Here is a description of Ed Murray Daylily from an Oakes Daylily on-line catalog http://www.oakesdaylilies.com/
ED MURRAY: * 4" bloom, 30" tall, Mid Season, Dormant One of the best darks - winner of the Stout Medal and the Lenington All American Award - count on it for gorgeous blooms and dependable performance. Hybridized by Grovatt, Registered 1971. Blooms June and July. Full sun, Zone 3-9.
Compare this description to the picture I have posted of my Ed Murray. Here's what catalogs don't usually have space to tell you:
- It is a mahogany dark red. The Petals are darker than the Sepals.
- The Stout Medal is given by the American Hemerocallis Society each year to the Best of the Breed and is the A.H.S.'s highest award. The Lenington All American Award is for the Best Performer Over a Wide Geographic Area. Both these awards tell you a lot about the lily.
- Dependable expands to mean it spreads better than most and easily divides.
- Zone 3-9 means it does not have winter kill in the coldest our area has to offer.
- Registered 1971 means it's so popular with growers that it is still featured in catalogs after 38 yrs.

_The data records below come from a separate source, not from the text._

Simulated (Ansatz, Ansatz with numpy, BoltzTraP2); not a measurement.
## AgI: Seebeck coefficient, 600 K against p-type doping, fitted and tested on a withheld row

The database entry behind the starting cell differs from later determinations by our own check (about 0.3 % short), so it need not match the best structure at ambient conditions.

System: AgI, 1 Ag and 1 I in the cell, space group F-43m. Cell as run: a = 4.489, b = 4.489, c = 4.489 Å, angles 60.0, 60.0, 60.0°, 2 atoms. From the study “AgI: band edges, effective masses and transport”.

- 4 inch bloom, in this case, means from tip to tip of the Petals. It also means on average.
- 30 inch scapes is the average height of the flower stem. The height of the leaves are not measured.
- Gorgeous blooms is in the eye of the beholder. I do agree Ed Murray is a beautiful daylily.
- Blooms June-July does not mean June 1st to July 30. My Ed Murray just started blooming June 29 but will probably bloom a good two months.